Andisiwe Makinana Political correspondent
DA Cape Town mayoral candidate Geordin Hill-Lewis celebrates with supporters in Athlone at the Cape Flats.
DA Cape Town mayoral candidate Geordin Hill-Lewis celebrates with supporters in Athlone at the Cape Flats.
Image: Esa Alexander

Cape Town mayor-elect Geordin Hill-Lewis has thanked Capetonians for giving the DA another mandate to govern the city, promising to earn the faith that voters have shown the party in the polls.

While Cape Town's results were yet to be announced at the end of business on Wednesday, the DA had an insurmountable lead in the province's only metropolitan municipality.

Projections show that the party will govern with a reduced majority from the 67% it won in the August 2016 elections, but it still had a comfortable majority.

“It's my absolute pleasure to announce that our election projections now show we can say with a great deal of confidence that voters have returned the DA to government with a convincing majority in the City of Cape Town.

“Our projections show that our majority will be about 58.5%, a full 40 percentage points ahead of our closest competitor party,” he told journalists at the provincial results centre in Cape Town.

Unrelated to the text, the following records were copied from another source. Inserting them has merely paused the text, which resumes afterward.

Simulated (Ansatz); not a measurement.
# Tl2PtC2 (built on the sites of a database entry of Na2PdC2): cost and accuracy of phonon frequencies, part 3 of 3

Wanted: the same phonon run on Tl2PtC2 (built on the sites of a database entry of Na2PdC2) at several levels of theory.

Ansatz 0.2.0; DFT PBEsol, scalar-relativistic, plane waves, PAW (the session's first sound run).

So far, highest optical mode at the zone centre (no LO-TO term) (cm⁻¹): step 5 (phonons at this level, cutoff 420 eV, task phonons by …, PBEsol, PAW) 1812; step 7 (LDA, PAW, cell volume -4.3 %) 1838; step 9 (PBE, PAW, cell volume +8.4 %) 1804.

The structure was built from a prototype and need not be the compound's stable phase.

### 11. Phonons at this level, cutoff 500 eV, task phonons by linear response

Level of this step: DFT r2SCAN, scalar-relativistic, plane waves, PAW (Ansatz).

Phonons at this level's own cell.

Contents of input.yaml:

“We appreciate this endorsement, we appreciate this faith and we will work every single day over the next five years to make sure the residents feel good about their decision on Monday to vote for the DA. That is our absolute goal,” he said.

When the IEC closed its centre at Century City, the metro's results were still outstanding.

Provincial IEC head Michael Hendrickse said 90.8% of the city's result slips had been captured by 3pm and they were hoping to finish the job sometime Wednesday evening.

All the local municipalities were complete, he said.

But the city's incoming mayor was already talking about his plans for the next five years.

“I am really privileged and humbled as the incoming mayor of CT, I can't wait to get started,” said Hill-Lewis.

The 34 year-old said the purpose of his government in an election where voters showed in an unprecedented way that they were unhappy with what is happening in local towns and cities across the country, was to make Cape Town a place of pride and hope for SA.

“We want people to see what is possible in SA with a good government under a DA government. We will absolutely, unashamedly and explicitly look to improve the lives of the poorest in our city and expand opportunity, grow our economy, improve safety and security in every community, improve public transport and make this the best place to live in SA no matter who you are, where you come from and what community you are in.

“That's what we call inside our party: the DA difference. We want every South African to be proud of that, and we want every South African to feel it in their own lives and we want to show that in Cape Town,” he said.

This also means doing more in Cape Town to protect residents from the consequences of failing basic services at national government level. He cited electricity, safety, policing and public transport as examples of national government failures that the city will be intervening in.

“It's a wonderful illustration or underscores how urgent this task that a day after the elections our country is plunged back into rolling electricity blackouts.

“We know that this is urgent and we have a strong mandate for the new DA government that is going to do more to protect residents and Cape Town from those consequences and to do more to improve the lives of the poorest.”

Hill-Lewis received congratulatory messages from his rivals when he arrived at the results centre earlier. ANC, EFF, GOOD and FF-Plus leaders were seen shaking his hand and congratulating him and the DA on their electoral performance.

Meanwhile, reflecting on voter turnout, Hendrickse said an analysis will be done. He said there were explanations which include a multiplicity of factors.

“We have apathy, we have alienation and this refers to a process on whether our own processes as IEC are such that they create too many hurdles for people to participate in our elections.

“You also have the fact that there are people who are choosing to go with the alternatives; whether it's a protest, social media groups, alternatives like court cases and not participating in our democratic electoral process and that is something we all have to look at as all of us. I think it's a challenge for all of us,” he said.

Hendrickse said one of the ways to improve on elections was on the experience of voters, especially looking at the experience of voters who had to go to temporary structures.

He would be engaging with local municipalities to see to what extent they could assist the IEC with putting up better temporary structures in suited places, so that voters across the board could have an improved voting experience.